Kids and Money
Bill Bonner, the Founder of Agora Financial, a contrarian investment newsletter company of which I am a big fan and subscriber, and author of, most recently, Empire of Debt, has some interesting, and entertaining, thoughts on the issue of kids and money from the perspective of a wealthy parent.
We have decided to tell the children about money.
Not money in the abstract as we talk about it here in The Daily Reckoning, but in the concrete. Our money. Personal money. Direct, immediate, tangible money. It’s time we explained to the children what we have, what they can expect, and what is expected of them. They are growing up now and beginning careers, families, projects of their own, and it’s time for them to learn.

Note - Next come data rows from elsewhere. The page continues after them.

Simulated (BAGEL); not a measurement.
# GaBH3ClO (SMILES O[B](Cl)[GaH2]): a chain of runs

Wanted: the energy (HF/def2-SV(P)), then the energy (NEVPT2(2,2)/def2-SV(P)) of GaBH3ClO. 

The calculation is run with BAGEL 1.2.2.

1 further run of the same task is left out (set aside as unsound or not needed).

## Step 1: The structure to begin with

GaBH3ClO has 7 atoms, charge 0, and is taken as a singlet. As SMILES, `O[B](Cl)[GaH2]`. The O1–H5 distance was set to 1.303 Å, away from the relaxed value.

The thought came to us during a session with Jules, who volunteered that he saw no reason to work in the summer. His rich friends weren’t required to; there was no reason he should either.
An estate planning lawyer tells him:
‘When families get some money,’ an estate planning lawyer in London told us, ‘things go all right until the guy who made the money dies. Usually, that’s when the problems begin, because the next generation doesn’t know how to preserve it, and they usually don’t even know where it came from. So, they argue over who gets what and why. Finally, it is the lawyers who end up with most of it.’
Of his own sucess Bonner writes:
We were well over the age of 40 before we had any money at all. That was the first time in our lives when we lived in a house with air conditioning. But by then, the wind had shifted and was at our backs. By the time we hit 50, the business was booming and we entered an entirely new stage in our lives. We moved to Paris and the children went to private school. We bought a summerhouse. Things started looking peachy.
……..
But the last decade is the only one the children can recall….. It’s all pretty plummy for those young dandies. Which gives them a limited view of the real world.
He imagines how the conversation will go:
‘Oh Dad,’ Jules is certain to interrupt. ‘What are you trying to tell us?’
‘We are just describing the family business,’ we will explain.
‘Maybe you should come to the point,’ he will suggest.
‘But this is the point,’ we will reply. ‘This is the family business. We are telling you about it, because that is how we are able to live the way we do and send you off to Boston to go to college next year.’
‘But Dad, I’m not interested in the family business,’ replied Jules.
How does it all end? When Bonner tells his kids that they won’t inherit any money (Part II):
‘Are you kidding, Dad?’ Jules chimed in. ‘As soon as you’re gone, we’ll have this place up for sale and we’ll take the money and buy a condo at the beach …. where there are no shutters to paint….’
‘And no stone walls to put up,’ added Henry gleefully…
‘And a TV in every room,’ Edward added, getting into the spirit of it.
‘We’ll sell the business, too,’ Jules went on. ‘You have to work all the time… I don’t want to work like that.’
‘But don’t worry, Dad,’ said Henry, generously. ‘We won’t sell the gypsy wagon; we need somewhere to store our video games.’